Posted on 05 August 2020

The Wright brothers fly their first manned glider at Kitty Hawk, North Carolina, to test their control system. It does not produce enough lift to make more than a handful of flights.

In the bigger global picture, Pablo Picasso begins to show his paintings, Sigmund Freud writes The Interpretation of Dreams, and Max Planck formulates quantum theory. The US Navy commissions its first submarine, the USS Holland.
AUGUST 10, 1900
Wilbur Wright writes to Octave Chanute telling of plans to construct a full-size glider and enlisting his aid in obtaining necessary materials unavailable in Dayton, Ohio.

“Dear Sir: It is my intention to begin shortly the construction of a full size glider. Hitherto I have used pine in the frames but for the large machine I wish to us spruce, a wood not obtainable in Dayton yards. It would oblige me greatly if you would give me the name of a Chicago firm of whom I could get the timber I need. Also I would be glad to have your advice as to a suitable varnish for the cover. I have been using shellac. Yours truly, Wilbur Wright”

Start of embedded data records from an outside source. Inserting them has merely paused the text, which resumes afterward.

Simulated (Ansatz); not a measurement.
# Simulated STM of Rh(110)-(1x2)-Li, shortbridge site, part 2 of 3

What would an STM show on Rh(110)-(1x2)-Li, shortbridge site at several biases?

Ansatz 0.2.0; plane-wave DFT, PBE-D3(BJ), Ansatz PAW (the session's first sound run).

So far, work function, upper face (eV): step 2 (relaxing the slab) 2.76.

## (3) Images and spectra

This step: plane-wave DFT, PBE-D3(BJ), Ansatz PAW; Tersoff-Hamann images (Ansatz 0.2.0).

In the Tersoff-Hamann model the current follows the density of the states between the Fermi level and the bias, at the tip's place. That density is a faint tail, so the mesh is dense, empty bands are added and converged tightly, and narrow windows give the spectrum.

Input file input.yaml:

Octave Chanute was an American civil engineer and aviation pioneer. He provided many budding enthusiasts, including the Wright brothers, with help and advice, and helped to publicize their flying experiments. At his death he was hailed as the father of aviation and the heavier-than-air flying machine.

AUGUST 16, 1900
Joseph J. Dosher, in charge of the Kitty Hawk Weather Bureau Station, supplies data on prevailing winds and on nature of the region in a response to Wilbur’s letter of August 3.
Dosher said they had a beach a mile wide without trees or other obstructions. The winds in the autumn blew from the north or northeast. Boarding was available in the village, but they would have to bring tents for lodging. Dosher passed the letter to Captain William Tate, the local notary, county commissioner,  former postmaster, and the only “banker” in Kitty Hawk who had been to high school.

The US Coast Guard Lifesaving Station at Kitty Hawk, NC doubled as the U.S. Department of Agriculture Weather Station.

AUGUST 18, 1900
William J. Tate, writes the Wright brothers recommending Kitty Hawk as a suitable place to conduct experiments in “scientific kite flying.” 
Tate’s warm response to Wilbur: "I will take pleasure in doing all I can for your convenience & success & pleasure," wrote Tate, "& I assure you [that] you will find a hospitable people when you come among us.”

William J. Tate and his family in front of the Kitty Hawk Post Office 1900.